Creative climate activists use paintings for protests
By Amy Bradley
On Wednesday 22nd February, climate activists from King’s College London used non-violent protesting to campaign for urgent divestment of fossil fuels at the university. Concerns have circulated around the use of fossil fuels and their damaging effects on climate change for many years, but now students at KCL are taking a stand.
The actions have become part of a weekly movement in response to the lack of acknowledgment of the issue, despite grounding scientific evidence on the use of such resources and their consequences.
The burning of fossil fuels, such as oil and coal, releases carbon dioxide into the atmosphere and is said to be one of the leading causes of environmental sustainability issues.

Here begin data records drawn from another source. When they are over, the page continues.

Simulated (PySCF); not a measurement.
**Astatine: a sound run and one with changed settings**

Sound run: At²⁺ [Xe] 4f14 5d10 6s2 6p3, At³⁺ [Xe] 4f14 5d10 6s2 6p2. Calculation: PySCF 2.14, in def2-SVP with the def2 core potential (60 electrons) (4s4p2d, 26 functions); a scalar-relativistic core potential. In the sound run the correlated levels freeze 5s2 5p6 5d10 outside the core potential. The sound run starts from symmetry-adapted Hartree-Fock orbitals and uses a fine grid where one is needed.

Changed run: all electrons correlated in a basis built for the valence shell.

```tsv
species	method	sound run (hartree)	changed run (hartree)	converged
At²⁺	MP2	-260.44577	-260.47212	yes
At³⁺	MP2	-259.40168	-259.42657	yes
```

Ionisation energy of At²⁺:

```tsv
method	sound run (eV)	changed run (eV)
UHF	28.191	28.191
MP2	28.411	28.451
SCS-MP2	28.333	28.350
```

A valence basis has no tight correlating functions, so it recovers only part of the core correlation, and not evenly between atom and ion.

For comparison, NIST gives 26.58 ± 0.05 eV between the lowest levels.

Previous campaigning has resulted in suspension, criminal damage charges, and arrests amongst participators, many of whom study at the institution. One PhD student at the university, Roger Hallam, said of his frustration: “It has now become necessary to spray paint the entrance of an institution which has been ignoring the basic science on climate change for three decades.”
The painting of the Strand campus, home to faculties including the arts, humanities, and social sciences, is just one of the contributing actions of an ever growing passionate campaign group.
Student fasts, further protests, and louder voices have been promised by activists at King’s College Climate Emergency, should the university choose to continue what is seen to be ignorance of this matter.